Patent law is an area of the law that can seem shrouded in mystery. Even a basic knowledge of patents and their implications can be hugely beneficial to an entrepreneur or inventor.
IP attorney Raz Messerian describes a patent as a "sword" and not a "shield" in protecting your idea. A patent gives one the right to stop others from making or selling or using a patented invention or process. It doesn't protect you or give you the right to make something.
If you value your invention and want to create a monopoly for yourself, then you should absolutely get your idea patented. Having a patent does not necessarily provide complete protection from others infringing on your ideas or process. Having a patent gives you the right to stop those that may try to infringe on your idea.
There are two different types of patents that you should concern yourself with: design and utility.
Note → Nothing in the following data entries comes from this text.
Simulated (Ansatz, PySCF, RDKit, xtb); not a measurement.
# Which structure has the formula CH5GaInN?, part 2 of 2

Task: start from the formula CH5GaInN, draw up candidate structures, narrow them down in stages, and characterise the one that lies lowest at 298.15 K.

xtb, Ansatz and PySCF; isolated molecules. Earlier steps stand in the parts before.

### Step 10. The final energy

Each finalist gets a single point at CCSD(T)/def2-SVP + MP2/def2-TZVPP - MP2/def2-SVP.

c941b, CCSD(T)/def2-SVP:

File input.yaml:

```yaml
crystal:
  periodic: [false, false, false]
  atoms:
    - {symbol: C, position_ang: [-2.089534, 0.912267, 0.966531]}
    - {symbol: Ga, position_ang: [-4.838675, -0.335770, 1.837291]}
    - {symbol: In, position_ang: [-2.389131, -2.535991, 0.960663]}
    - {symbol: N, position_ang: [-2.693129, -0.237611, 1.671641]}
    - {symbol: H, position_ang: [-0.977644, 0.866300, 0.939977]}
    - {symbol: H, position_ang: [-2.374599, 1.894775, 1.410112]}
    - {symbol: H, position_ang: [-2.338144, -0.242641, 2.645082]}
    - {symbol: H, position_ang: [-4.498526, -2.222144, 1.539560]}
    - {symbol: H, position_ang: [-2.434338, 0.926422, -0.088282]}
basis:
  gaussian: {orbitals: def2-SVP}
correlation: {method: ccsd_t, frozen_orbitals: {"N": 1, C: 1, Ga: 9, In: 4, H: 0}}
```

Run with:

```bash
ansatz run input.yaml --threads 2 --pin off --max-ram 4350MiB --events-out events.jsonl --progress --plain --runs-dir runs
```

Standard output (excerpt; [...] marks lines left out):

Utility patents protect the way something works. On the other hand, a design patent protects the look, feel, and aesthetics of something.
After you've decided what kind of patent you want and what is best for your particular invention, you should consider what kind of patent application you would like to file. There are two types of patent applications: provisional and non-provisional.
A non-provisional application is the "real deal" application. You must file this if your ultimate goal is to get a patent. It discloses the bells and whistles of your invention.
By contrast, the provisional application is an optional step. The provisional application never issues into a patent. If you are already sure that you absolutely want your idea to get patented, there is no point for you to file a provisional patent application.
The purpose of a provisional application is to save your place in line. It is relatively short and bare-boned, relatively inexpensive, buys you time and serves as official proof, as of the filing date, that you are the inventor. You can now safely go out and market your idea, disclose it to the world. You no longer have to worry about protection of your idea.
A non-provisional patent application is ultimately picked up and is read through by an examiner, scrutinized, and hopefully one day turns into a patent. A provisional patent is like an "egg" incubating and no one actually picks it up. Half of the people that file provisional applications never actually goes through to pursue the idea.
You have one year from the date you publicly disclose your product to file for a patent in the United States. The U.S. uses the "first-to-file" standard for determining the true inventor of a product, so that means you'll want to have your application submitted as soon as you can.
Just because your patent application is pending does not mean you should sit idle. Develop a name for yourself. Become the household name or brand for your product, especially in the tech industry. Sometimes it may take about three years to get a patent granted, so you will want to work on building your business and brand while the Patent Office processes your application.
If you need guidance on patents, we recommend you contact Attorney Raz Messerian with Loza & Loza. Raz has worked at one of the nation’s largest intellectual property law firms and represented many clients of various sizes: from Fortune 500 companies to solo inventors.
Hopefully, you now understand the importance of and the process behind patents. Be sure to thoroughly research patents and the application process before moving forward to determine if filing for a patent is truly the right path for you.